The tragic mystery of Malaysia Air Flight 370 continues, but the current search effort will not. After two months and a search that covered 329 square miles, investigators have not found a single piece of the missing plane or its contents, and now think they mistook their own electronics for black-box pings. CNN reported on this yesterday as the search nations reached a consensus on the failure:
The four acoustic pings at the center of the search for Malaysia Airlines Flight 370 for the past seven weeks are no longer believed to have come from the plane’s black boxes, a U.S. Navy official told CNN.
The acknowledgment came Wednesday as searchers wrapped up the first phase of their effort, having scanned 329 square miles of southern Indian Ocean floor without finding any wreckage from the Boeing 777-200.
Authorities now almost universally believe the pings did not come from the onboard data or cockpit voice recorders but instead came from some other man-made source unrelated to the jetliner that disappeared on March 8, according to Michael Dean, the Navy’s deputy director of ocean engineering.

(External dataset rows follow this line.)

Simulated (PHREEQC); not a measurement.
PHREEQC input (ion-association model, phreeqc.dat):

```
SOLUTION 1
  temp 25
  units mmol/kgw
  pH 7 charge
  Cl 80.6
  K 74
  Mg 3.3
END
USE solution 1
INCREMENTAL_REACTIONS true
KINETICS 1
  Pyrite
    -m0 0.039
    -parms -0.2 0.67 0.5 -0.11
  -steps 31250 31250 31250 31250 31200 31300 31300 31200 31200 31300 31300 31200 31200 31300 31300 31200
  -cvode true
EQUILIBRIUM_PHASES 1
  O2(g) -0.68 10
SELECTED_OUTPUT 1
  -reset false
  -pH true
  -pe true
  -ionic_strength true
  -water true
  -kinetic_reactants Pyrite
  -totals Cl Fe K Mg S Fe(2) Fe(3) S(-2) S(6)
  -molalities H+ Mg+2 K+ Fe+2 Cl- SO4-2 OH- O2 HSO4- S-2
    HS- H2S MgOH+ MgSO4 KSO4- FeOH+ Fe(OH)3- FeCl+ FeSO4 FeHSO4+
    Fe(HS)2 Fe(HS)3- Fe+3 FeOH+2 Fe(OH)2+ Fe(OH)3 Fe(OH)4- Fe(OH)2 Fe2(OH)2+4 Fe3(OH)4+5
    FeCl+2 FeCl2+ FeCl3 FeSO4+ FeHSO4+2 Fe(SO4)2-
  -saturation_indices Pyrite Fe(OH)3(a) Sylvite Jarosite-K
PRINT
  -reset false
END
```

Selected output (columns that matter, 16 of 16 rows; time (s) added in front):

The Washington Post confirmed it today:
Since early April, the search had focused on an area in which crews detected four deep-sea acoustic signals — presumably from the black boxes of Malaysia Airlines Flight MH370. Thursday, the Australian agency leading the operation said that an underwater search of that zone had concluded with “no signs of aircraft debris.”
“The search in the vicinity of the acoustic detections can now be considered complete,” Australia’s Joint Agency Coordination Centre said in a release. In the judgment of investigators, “the area can now be discounted as the final resting place of MH370.”
That determination, coming more than two and a half months after the plane’s disappearance, adds further ambiguity to what was already one of the greatest mysteries in aviation history. With the acoustic signals leading to an apparent dead end, the search now enters a more daunting stage — one in which crews will scour a broader area of the Indian Ocean without any fresh leads to pursue.
From both reports, it appears that the search is still going to focus on the southern, Indian Ocean route presumed since satellite data provided two possible arcs for Flight 370. The other would have taken the plane over land, and a rogue flight in that direction should have been picked up by military and/or civilian aviation radar. In August, private-sector firms will start scanning a much broader area of the projected range on the southern arc, but that will likely take months, if not years, to complete.
Meanwhile, the families still wait to hear what happened to their loved ones and get answers that may never come. It’s a tragedy with no end in sight for the families of the victims.